Many of us have the luxury of not having to think about waste. At most, we put trash in designated receptacles—it’s very much a throw away and forget endeavor. And yet, our country today enjoys a far cleaner environment than what you would’ve seen between the 1950s and 1980s. What changed? Regulations. Two, to be specific: The Solid Waste Disposal Act as well as the Resource Conservation and Recovery Act. These acts enacted a series of regulations that now mandate the treatment of waste, defining everything from how we store waste to how we eventually close landfills to minimize future infiltration to the waste mass and collect gases produced by the landfill.

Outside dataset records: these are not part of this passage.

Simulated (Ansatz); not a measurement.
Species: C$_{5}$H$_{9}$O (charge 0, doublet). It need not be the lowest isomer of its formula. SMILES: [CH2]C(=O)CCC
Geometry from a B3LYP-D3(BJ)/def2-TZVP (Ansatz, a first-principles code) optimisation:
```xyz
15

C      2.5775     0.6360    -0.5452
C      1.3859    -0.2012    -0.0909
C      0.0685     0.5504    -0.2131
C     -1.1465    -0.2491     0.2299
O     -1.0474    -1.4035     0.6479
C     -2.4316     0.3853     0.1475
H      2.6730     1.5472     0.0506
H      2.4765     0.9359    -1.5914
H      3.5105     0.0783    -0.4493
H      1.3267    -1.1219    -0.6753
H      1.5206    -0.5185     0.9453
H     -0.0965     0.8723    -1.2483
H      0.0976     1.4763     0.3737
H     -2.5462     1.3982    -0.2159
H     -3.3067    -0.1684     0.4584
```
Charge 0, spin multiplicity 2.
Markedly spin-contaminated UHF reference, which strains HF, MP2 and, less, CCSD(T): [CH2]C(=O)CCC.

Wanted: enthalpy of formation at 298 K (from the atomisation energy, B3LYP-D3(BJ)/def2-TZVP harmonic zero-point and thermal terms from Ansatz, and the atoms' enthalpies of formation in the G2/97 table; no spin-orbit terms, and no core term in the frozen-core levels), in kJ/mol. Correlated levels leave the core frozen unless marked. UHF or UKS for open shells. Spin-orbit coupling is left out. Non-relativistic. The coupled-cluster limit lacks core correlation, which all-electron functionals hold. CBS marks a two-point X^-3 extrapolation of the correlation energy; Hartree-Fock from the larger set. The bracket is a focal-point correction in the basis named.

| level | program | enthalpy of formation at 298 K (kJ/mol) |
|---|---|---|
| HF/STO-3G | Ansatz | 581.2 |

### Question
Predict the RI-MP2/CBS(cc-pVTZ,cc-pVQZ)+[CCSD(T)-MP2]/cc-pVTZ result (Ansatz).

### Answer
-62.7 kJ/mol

For contractors interested in breaking into the waste disposal industry, understanding how to design a landfill closure system that meets each qualification for a compliant cap is one route toward winning a competitive bid. Read on to learn the history of RCRA Subtitle D landfill compliance, why it has become the benchmark for many landfill closure projects, and how partnering with the right manufacturer can set you on the right path.
A brief history of waste
America at the turn of 20th century, following the second industrial revolution, began catering to the modern consumer. It was a boom triggered by techniques like assembly line manufacturing practices implemented at Ford Motors and elsewhere. Assembly lines massively increased industrial output and surged a demand for raw goods like coal and steel. While the new manufacturing boom went on to change the tide of World War II, its byproducts also contributed to acid rains and smog across the country.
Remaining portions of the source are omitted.